MORT KONDRACKE, CO-HOST: I’m Mort Kondracke. We’re "The Beltway Boys."
Well, the hot story of the week was bad week. That is, in Iraq. There, there was this suicide bombing at the tent in Mosul, previously thought to be a fairly safe city, killing 22. Suicide bomber got in there somehow. We don’t know how.
Second, there was a shooting in wide, in wide-open daylight by unmasked gunmen of election workers.
Three, there was the, this ACLU report based on e-mails from the government, indicating that harsh treatment at Abu Ghraib (search) and at Guantanamo might have been high-level policy, and also harsher than previously expected.
All that, you know, a downer for support for the president’s war efforts.
Here’s the president talking about the attack on the, on the tent.
(BEGIN VIDEO CLIP)
GEORGE W. BUSH, PRESIDENT OF THE UNITED STATES: No question about it, the bombers are having an effect. You know, these people are targeting innocent Iraqis. They’re trying to shake the will of the Iraqi people, and frankly, trying to shake the will of the American people. And, you know, car bombs that destroy young children, or car bombs that indiscriminately bomb in religious sites, are effective propaganda tools.
(END VIDEO CLIP)
KONDRACKE: But the good news is that by a 58 to 39 percent margin, according to The Washington Post-ABC poll, Americans think that we should stay in Iraq, even though 56 percent don’t think that the war was worth fighting in, in the first place.
I mean, basically what this means is that Americans know that we cannot leave precipitously and let the country descend into chaos, that we’ve got to stick it out.
And the good news also is that 48 percent think that we are making good progress toward a democratic Iraq. The election is January 30. And that will be a crucial moment when Iraq acquires a legitimate government.
Now, we can’t even leave after that. We cannot leave until an Iraqi security force is in place that can control its own country.
BARNES: You know, I think the suicide bomber there in Mosul, at least the group that claimed responsibility for it, said he had worked there for four months. He was actually an employee there at the camp in Mosul (search), which is scary in itself.

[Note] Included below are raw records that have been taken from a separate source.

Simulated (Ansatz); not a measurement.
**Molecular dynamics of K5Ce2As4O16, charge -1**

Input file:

Now, the terrorists and the Ba’athist, I think, are trying to achieve three outcomes. The president sort of suggested this. One, of course, is to stop the election from happening, and that, another is to stir civil war between the Shi’ites and the Sunnis. That’s why they bombed in Karbala and Najaf, the Shi’ite holy sites. And lastly, they want America to cut and run.
Now, I don’t think I’m Pollyannish in saying that they’re not achieving any of those goals. The election’s going to go ahead, U.S. isn’t going to cut and run. I don’t think they’re going to have a civil war.
But there’s no reason to sugarcoat the situation. They’re going to have this election with a high level of violence, at least in the triangle, or the Sunni triangle, or whatever you want to call it, in the middle of, of Iraq, which includes Baghdad.
But things are getting better. People are moving back into Fallujah (search). And Mort, you’ll remember that all the people, all the skeptics, all those people who were skeptical about whether you could carry off a real democratic election in El Salvador, and then more recently in Afghanistan, I think are probably the same people who are skeptics about doing that in Iraq. And they were, they were wrong in those earlier cases, and I think they’re wrong this time.
Now, hot story number two is road to reform. This is the road to Social Security reform. And the president has started his campaign in favor of it. I think he’s making some headway, a little headway. I don’t want to, I don’t want to over credit him, but I think he is making some headway.
He’s really making two points in all these speeches and summits and everything that he’s going through. One is that Social Security faces a financial crisis. And the other, of course, is the joy of having your Social Security payroll tax used to invest money in one of these personal accounts.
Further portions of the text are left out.